I have a lesbian friend getting married, they get their share of looks and comments, but they can go to a gay club, they can get married, they can walk holding hands in the mall because there is a 99% chance that they are not the only gay couple in the mall thats holding hands. They will get stared at, and old people will shake their heads, but there will also be people who smile at their inloveness and feel inspired by their boldness. Last but not least, no one will be phoning the SAPD. Can you do this in Pakistan?? Shrilanka? If not, being gay isnt the same all over the world.
It is not the same, no but that does not necessarily make it easier. All it means is that the LGBT community faces a different set of problems.

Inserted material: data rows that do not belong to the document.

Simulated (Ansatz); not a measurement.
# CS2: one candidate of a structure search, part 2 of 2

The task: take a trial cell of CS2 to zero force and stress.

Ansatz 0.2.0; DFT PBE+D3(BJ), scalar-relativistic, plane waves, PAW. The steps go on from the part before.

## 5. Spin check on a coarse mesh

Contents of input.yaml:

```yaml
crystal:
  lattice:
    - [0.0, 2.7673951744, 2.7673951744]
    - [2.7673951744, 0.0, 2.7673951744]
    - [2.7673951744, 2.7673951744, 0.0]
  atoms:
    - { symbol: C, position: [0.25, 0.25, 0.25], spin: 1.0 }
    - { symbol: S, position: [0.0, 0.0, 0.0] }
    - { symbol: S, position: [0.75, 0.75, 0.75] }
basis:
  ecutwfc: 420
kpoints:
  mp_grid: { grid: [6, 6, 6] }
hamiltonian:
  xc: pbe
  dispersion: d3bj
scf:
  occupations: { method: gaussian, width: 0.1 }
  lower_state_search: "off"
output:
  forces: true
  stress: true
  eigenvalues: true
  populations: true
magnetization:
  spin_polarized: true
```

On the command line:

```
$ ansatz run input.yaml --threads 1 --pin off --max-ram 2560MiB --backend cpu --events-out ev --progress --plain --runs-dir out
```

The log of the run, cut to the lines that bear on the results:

Sri Lanka is a predominantly Buddhist country, of the Theravada tradition. The third precept (one that is often cited when arguing against homosexuality) states: "Kamesu micchacara veramani sikkhapadam samadiyami." literally "I take the rule of training not to go the wrong way for sexual pleasure." as for what the "wrong way" is not further elaborated but in the Bahitika Sutta, Ananda is asked how to distinguish between praiseworthy and blameworthy behaviour. He answers that any behaviour which causes harm to oneself and others could be called blameworthy while any behaviour that causes no harm (and presumably which helps) oneself and others could be called praiseworthy. This is further reinforced by the Buddha in the Dhammapada: "The deed which causes remorse afterwards and results in weeping and tears is ill-done. The deed which causes no remorse afterwards and results in joy and happiness is well-done." So I would argue that Homophobia not only has no foundation in Buddhism but that it is an affront to it and that any loving and healthy relationship between adults of any gender in the lay Buddhist community is sanctioned.
But to return to my main point, all I meant is that there are many less obvious problems that are often overlooked when one focuses intently at the more obvious ones. Until LGBT and heterosexual couples and individuals are treated and viewed no differently from each other there is much room for improvement.